GARLAND — After the next mayoral election in Garland, residents will not have to wait four years to select a new leader.
During a Tuesday night meeting, Garland Commissioners approved a charter amendment to change the mayoral term to two years. It was previously four. The decision followed a public hearing in January, which was a result of debate between commissioners in 2015. Mayor Pro Tem Haywood Johnson and Commissioner Ralph Smith requested the change. Their reasoning was to give residents a chance to select a new leader if they were not satisfied with the mayor’s actions.
Commissioner Judy C. Smith made a statement regarding the mayoral term and voted against it. She wants it to be consistent with other commissioner terms, which are four years. She expressed her thoughts for the record.
“I’d like for the citizens of Garland to know that I have no problem with changing the term of mayor to two years as recommended by the majority of commissioners,” Smith said. “However, I do feel that the commissioner term needs to be consistent with the mayoral term needs to be consistent for the reasons given being that it gives the citizens of Garland an increased opportunity to vacate an individual from a position of service, I feel the same to be true of the commissioner seat as well, and believe it to be in order that both commissioner and mayoral terms be consistent.”
Mayor Winifred Murphy, who was not present, also disagrees with the change since Garland is such a small town without a manager, which leaves commissioners having to deal with infrastructure needs. She believes a couple of years is not enough for a mayor to accomplish things. Murphy believes “the importance of collective visioning, continuity of services, and long-range planning will be compromised.”
Garland’s mayor-council government consists of one mayor and five commissioners. One member serves as mayor pro tem. Officials on the council serve four-year terms.

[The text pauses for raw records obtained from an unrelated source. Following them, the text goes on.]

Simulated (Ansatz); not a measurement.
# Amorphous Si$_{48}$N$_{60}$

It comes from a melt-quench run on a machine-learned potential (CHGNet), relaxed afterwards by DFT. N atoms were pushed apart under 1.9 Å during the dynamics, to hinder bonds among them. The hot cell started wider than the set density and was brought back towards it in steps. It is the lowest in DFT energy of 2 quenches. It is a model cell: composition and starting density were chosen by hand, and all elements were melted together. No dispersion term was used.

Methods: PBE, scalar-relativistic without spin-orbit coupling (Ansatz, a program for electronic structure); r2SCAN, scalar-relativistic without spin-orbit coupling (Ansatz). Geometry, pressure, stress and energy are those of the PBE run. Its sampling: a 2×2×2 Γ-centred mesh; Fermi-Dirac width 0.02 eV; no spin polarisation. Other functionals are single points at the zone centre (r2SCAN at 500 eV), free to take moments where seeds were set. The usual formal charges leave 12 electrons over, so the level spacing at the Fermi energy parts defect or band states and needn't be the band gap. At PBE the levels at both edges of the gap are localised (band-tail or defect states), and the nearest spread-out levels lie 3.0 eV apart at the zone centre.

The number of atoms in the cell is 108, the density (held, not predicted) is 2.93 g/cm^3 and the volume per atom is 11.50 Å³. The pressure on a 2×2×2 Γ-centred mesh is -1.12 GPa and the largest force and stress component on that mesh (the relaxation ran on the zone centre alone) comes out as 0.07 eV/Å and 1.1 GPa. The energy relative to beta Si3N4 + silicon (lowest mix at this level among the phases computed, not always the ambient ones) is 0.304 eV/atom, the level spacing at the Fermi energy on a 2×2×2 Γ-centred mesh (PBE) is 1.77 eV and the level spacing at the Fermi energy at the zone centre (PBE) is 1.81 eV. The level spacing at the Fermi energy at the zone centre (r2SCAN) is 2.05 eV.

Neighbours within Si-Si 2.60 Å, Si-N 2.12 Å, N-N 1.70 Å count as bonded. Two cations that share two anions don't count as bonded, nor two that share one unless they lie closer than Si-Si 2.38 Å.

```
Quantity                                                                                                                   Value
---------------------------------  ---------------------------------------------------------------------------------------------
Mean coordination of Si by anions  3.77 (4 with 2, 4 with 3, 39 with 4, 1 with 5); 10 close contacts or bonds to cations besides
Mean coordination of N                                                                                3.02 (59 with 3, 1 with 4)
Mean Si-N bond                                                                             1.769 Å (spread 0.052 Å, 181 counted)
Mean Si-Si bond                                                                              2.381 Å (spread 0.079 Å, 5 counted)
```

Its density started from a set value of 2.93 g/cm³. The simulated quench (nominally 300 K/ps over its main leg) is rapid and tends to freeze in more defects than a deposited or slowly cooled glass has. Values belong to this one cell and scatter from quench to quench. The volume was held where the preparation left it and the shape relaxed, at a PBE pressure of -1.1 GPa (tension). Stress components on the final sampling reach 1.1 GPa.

Town Clerk Pamela Cashwell said information about the new adoption will be published and will be in full force after Tuesday, Feb. 9, 2016. It will be the basis for the election in 2017. Previously, Murphy stated that she does not plan to run for another term, which expires in 2017. She was elected in 2013.
“As mayor, it is always my goal to provide leadership that will best serve the town and it is my desire for mayors after my tenure to have consistent and stable leadership,” said Murphy previously about the mayoral term.